Tuesday, February 16, 2010

random acts of success

Nylon is one of the more useful human inventions and its discovery was an accident. Someone forgot to turn a bunsen burner off in the lab and in the morning there was a stringy mess in the beaker of chemicals that was there the previous night. It took quite an effort to reproduce the process and eventually a very viable commercial product resulted.

Every year I get a cool book from my father-in-law, who seems to always find an author to send a skud missile directly into the heart of my most cherished beliefs and ways of thinking.

Last December's effort was a book called the "Drunkard's Walk: How Randomness Rules our Lives." Like the Black Swan, this book argued convincingly that a vast amount of what goes on in business and life is random and has little to do with talent and ability. These of course play a role on success but not as great as we like to think in North America.

As a designer, I grew up believing that anything that does not happen by accident, happens by design. I believe in choice rather than fluke. But as a coach who has a very successful coaching practice, I am now looking back on my success with a great deal more humility.

Although I have become a very skilled coach out of sheer practice (I've logged over 10,000 hours coaching professionally), much of my success has nothing to do with my coaching skills and more to do with the fact I started thirteen years ago. There was very little competition back then and I have always been a good sales person. I started getting clients when I actually had very little coaching skill. Most of the skills I have developed have been a direct result of the clients I have worked with. I coach very sophisticated, very successful, very high networth entrepreneurs. These people demand a lot from me and they have forced me to grow. The first one I coached led to everyone else and that first one was a random act. He came out of the blue at a chance meeting. I don't think I'd want to be starting out now. No offense to me (none taken).

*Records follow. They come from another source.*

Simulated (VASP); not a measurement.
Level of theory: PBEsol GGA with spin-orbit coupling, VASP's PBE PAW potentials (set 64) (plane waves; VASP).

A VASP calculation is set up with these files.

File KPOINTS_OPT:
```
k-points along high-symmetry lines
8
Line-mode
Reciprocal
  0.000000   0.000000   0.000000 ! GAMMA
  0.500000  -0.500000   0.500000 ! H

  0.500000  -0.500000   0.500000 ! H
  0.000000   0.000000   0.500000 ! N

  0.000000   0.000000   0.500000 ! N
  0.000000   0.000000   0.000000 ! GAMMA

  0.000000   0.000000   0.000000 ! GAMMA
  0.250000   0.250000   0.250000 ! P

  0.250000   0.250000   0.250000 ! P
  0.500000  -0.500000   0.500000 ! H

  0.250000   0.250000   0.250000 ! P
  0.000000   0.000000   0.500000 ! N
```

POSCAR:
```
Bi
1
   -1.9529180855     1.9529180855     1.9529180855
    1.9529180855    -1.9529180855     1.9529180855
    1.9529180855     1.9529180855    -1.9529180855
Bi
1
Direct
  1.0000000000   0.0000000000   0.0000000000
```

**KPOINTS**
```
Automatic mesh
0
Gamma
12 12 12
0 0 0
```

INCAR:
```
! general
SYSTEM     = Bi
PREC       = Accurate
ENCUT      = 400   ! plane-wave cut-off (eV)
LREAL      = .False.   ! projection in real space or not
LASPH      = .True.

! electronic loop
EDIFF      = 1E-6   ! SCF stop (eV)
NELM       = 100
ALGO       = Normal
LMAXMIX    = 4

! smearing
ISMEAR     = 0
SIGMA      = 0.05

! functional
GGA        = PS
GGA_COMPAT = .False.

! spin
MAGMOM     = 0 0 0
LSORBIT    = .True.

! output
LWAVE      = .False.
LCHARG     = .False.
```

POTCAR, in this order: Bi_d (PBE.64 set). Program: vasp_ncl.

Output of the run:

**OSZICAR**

Luck, as the saying goes, is when opportunity meets preparation. Chance does favour the prepared mind. Bill Gates was prepared. Steve Jobs too. And it helps to be born in a particular 5 year period if you want to be a tech billionaire. Are they talented and skilled. Obviously. But that's just entry into the arena. They made the best of what came along and what came along was largely outside of their control.

Skill is not necessarily a cause of success. Success and skill are highly correlated for sure but the most skilled are not always the winners. Take Steven Bradbury who won the Gold medal in 2002 in the 1000m speed skate after everyone in front of him crashed.

And let's don't even get started on mutual fund managers where it takes decades to determine if there results are truly due to their abilities. Most of the time they aren't.

The conclusion of this book: if you're really successful, don't get too cocky; if you are struggling, don't get too depressed. It seems that one of the biggest factors in success is simply to be in the game. Pick a game, learn to play it well and watch for the scoring chances when they pop out.